Set in sumptuous countryside in North Yorkshire, Crathorne Hall Hotel was the perfect setting for my wife, daughter and self to experience the fayre on offer at this exceptional establishment.
On arrival we were greeted by General Manager, Peter Llewellyn and introduced to our waitress for the lounge dining experience, Denice Dimbleby, who proved to be outstandingly attentive and efficient. As a bit of a traditionalist, I chose for my starter the homemade soup of the day, which turned out to be white onion. It arrived with two homemade, perfectly warmed bread rolls of different type and flavour. The soup, cream in colour had a hint of sweetness, as all white onions tend to possess. In many ways the amount on offer was a challenge but I finished the delicious liquid with aplomb.

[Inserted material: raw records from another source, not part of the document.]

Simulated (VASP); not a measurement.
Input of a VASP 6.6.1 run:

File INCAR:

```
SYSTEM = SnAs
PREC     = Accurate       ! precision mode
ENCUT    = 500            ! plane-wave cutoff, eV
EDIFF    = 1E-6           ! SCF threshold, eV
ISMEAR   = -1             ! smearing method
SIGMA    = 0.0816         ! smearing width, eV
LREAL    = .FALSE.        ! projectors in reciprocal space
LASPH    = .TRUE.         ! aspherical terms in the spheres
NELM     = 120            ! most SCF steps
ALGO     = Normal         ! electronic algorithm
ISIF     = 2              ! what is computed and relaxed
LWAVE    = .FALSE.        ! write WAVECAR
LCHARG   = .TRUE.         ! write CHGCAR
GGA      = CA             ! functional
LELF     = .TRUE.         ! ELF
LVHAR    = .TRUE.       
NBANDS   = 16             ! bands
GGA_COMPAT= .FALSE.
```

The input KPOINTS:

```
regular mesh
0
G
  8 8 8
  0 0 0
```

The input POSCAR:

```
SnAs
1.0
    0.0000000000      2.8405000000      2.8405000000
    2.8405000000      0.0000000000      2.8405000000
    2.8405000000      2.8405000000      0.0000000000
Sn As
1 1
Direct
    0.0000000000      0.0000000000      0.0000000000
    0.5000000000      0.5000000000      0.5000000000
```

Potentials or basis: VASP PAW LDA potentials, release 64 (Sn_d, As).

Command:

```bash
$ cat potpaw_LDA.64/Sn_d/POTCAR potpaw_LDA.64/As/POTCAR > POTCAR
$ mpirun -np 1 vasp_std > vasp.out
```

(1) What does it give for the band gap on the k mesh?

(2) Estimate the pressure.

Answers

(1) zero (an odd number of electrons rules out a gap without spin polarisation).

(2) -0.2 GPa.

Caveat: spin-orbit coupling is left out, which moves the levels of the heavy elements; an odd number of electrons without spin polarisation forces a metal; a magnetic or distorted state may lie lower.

My wife’s opening dish was Tempura Prawns with a sweet chilli dip. Often in restaurants, they skimp with the portions, but not here. There was probably 10 12 prawns covered in crisp, light batter and she assured me the lightness of the outer covering and the delicate taste of the prawns allowed for a quality starter which would not impinge on her main course to follow. Lesley, my daughter’s, first experience of the food at Crathorne was her main course of Cumberland Sausage and mash with caramelised red onion jus.
Presentation is often the key to a good meal and here a bed of creamy potato formed the base for three generous pork sausages. Surrounded by the jus it just looked every bit as tasty as Lesley, pronounced it to be. Freshly battered ‘Catch of the day’ with chunky chips and garden peas was the item I chose for my main. Attention to detail is a thing I always admire and this dish came with a half lemon wrapped in a sheet of muslin, bound with a blue tie. It stopped the dropping of pips onto the fish. Ingenious and relevant. The fish itself, pristine white demonstrated the chef’s ability to choose the finest haddock from the fishmonger.
Garden peas also arrived in a square pot, just another bit of flair. Chunky chips are notorious for being badly produced but here they arrived in regimented lines, forming a tower and the taste was superb. Lynda chose Thai Curry with aromatic rice, poppadums with chicken. She pronounced it superb. Not a normal lover of curry, Lynda enjoyed the subtle taste of the chicken in its curry sauce, which after a few seconds blossomed out with a bite not experienced on first taste. Rice was fluffy, and filled with herbs and spices to create its aromatic taste. For dessert, Lesley chose Vanilla Crème Brulle with a shortbread biscuit accompaniment and I experienced the Eton Mess. All that can be said about the taste of both dishes was sublime. A glass of crisp sauvignon blanc rounded off a delightful day and we headed home replete.